Open elowy01 opened 7 years ago
So the vcf has a CHROM named HLA-C*06:46N
?
If so, bcftools tools won't be able to parse this. CHROM names cannot have a colon or whitespace, see the VCF 4.1 spec (or any version), section 1.4: Data lines:
The colon symbol (:) must be absent from all chromosome names to avoid parsing errors when dealing with breakends. (String, no white-space permitted, Required).

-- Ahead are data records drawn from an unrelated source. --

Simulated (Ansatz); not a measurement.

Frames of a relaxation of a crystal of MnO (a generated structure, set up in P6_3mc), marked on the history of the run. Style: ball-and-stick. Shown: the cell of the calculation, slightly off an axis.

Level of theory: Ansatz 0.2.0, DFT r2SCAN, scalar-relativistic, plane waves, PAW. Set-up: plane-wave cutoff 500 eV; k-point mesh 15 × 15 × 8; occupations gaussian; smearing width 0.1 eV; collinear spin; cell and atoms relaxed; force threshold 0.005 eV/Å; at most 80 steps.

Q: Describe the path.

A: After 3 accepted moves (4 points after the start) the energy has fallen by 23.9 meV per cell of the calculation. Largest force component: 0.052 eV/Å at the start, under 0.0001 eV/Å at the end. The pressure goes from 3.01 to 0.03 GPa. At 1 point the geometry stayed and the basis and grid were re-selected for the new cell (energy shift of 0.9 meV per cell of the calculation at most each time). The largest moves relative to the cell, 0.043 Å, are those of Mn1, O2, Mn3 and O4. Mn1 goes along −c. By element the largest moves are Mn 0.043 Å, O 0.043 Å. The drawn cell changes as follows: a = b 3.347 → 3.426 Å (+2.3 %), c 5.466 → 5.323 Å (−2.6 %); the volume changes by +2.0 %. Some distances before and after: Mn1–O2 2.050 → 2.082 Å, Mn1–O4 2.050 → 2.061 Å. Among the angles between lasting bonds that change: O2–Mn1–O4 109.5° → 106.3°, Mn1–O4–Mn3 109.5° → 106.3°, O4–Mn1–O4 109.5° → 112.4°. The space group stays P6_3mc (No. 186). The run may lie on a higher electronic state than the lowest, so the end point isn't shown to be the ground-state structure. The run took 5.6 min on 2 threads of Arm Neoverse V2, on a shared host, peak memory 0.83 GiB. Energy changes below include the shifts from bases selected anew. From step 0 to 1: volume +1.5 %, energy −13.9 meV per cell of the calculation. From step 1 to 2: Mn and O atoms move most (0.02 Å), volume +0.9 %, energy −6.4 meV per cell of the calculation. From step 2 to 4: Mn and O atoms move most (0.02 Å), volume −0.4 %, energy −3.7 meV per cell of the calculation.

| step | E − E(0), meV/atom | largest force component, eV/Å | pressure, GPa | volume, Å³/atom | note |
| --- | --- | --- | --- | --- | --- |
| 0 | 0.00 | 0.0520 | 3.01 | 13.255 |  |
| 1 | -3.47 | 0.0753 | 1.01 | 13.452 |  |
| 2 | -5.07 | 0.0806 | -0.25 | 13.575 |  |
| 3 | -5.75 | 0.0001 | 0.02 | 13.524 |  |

If altering the VCF is an option, removing or swapping out the colon for another character would let bcftools view the VCF. Here's changing colons to underscores:
cat input.vcf.gz | bgzip -d | awk '{if($1 !~ /^#/){gsub(":","_",$1)}; print $0}' | bgzip > fixed.vcf.gz
I would suggest fixing any contig header lines like ##contig=<ID=HLA-C*06:46N...>
as well.
Hi,
I'am trying to run the following: bcftools view -r HLA-C*06:46N input.vcf.gz
And it did not work and I got the following: [synced_bcf_reader.c:949 _regions_init_string] Could not parse the region(s): HLA-C06:46N Failed to read the regions: HLA-C06:46N
Apparently the problem is in the colon that this contig has in its name. Is there a way of fixing this error?
Thanks,
ernesto